Just about every brand now has a toehold in social media - even such established staples as Land O’Frost and Sara Lee Deli, both of which recently launched campaigns centered around Facebook.
For Land O’Frost, its new community called Land O’Moms, is the brand’s first foray into social media, writes the New York Times. Consumers use the site to exchange recipes and parenting advice, download coupons, read articles from women’s magazines and communicate with popular mommy bloggers, the Times said.
Sara Lee Deli’s new campaign, for its part, is the second stage of an initiative called "Mama Saga" where visitors to the Facebook page watch video clips and get advice on food preparation and other matters.
Don’t Be Tone Deaf
However as such established brands - brands that usually have a continent of lawyers and PR advisers on the sidelines - move online they need to take care they are actually responding to what their customers want, Big Money writes. It points to Citigroup’s recent launch of its blog as an example of a brand that is tone deaf to online chatter.
“Not only did the bank launch the blog with a series of polished and very unconversational corporate messages, but it then neglected to post anything new for 15 days." Worse, it ignored the one truly relevant Citi conversation currently raging on blogs and Twitter, Big Money said — that Citi recently shut down the bank account of a gay social network, Fabulis, because the site's content "was not in compliance with Citibank's standard policies."

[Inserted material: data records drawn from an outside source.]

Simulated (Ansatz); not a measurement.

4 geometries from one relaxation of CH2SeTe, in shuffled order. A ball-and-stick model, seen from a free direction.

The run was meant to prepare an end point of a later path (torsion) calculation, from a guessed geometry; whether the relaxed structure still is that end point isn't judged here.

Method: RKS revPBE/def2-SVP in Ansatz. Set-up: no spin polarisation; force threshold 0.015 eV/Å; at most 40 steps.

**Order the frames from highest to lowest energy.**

"To its credit, Citi was quick to apologize to Fabulis via Twitter and offline chanels…But the bank still faces a social-media strategic quandary. Shouldn't it acknowledge the Fabulis furor on its New Citi blog?”
Too Many Hands
The problem is that some companies - especially the larger brands - have involved legal departments or PR in their social media efforts, Big Money said. It tells of a FTSE 100 company that had finally persuaded the legal department to let it start a Twitter account. The company asked their external public relations agency to write the tweets. But because the PR company had never used Twitter, they also had to involve their digital agency to publish the tweets. “But before the digital agency could publish anything, each tweet had to be signed off by - you guessed it! - legal."
The end result? “When the first "test" tweet was sent to legal to be vetted, the 140 character message was returned with a 100-character legal disclaimer attached.”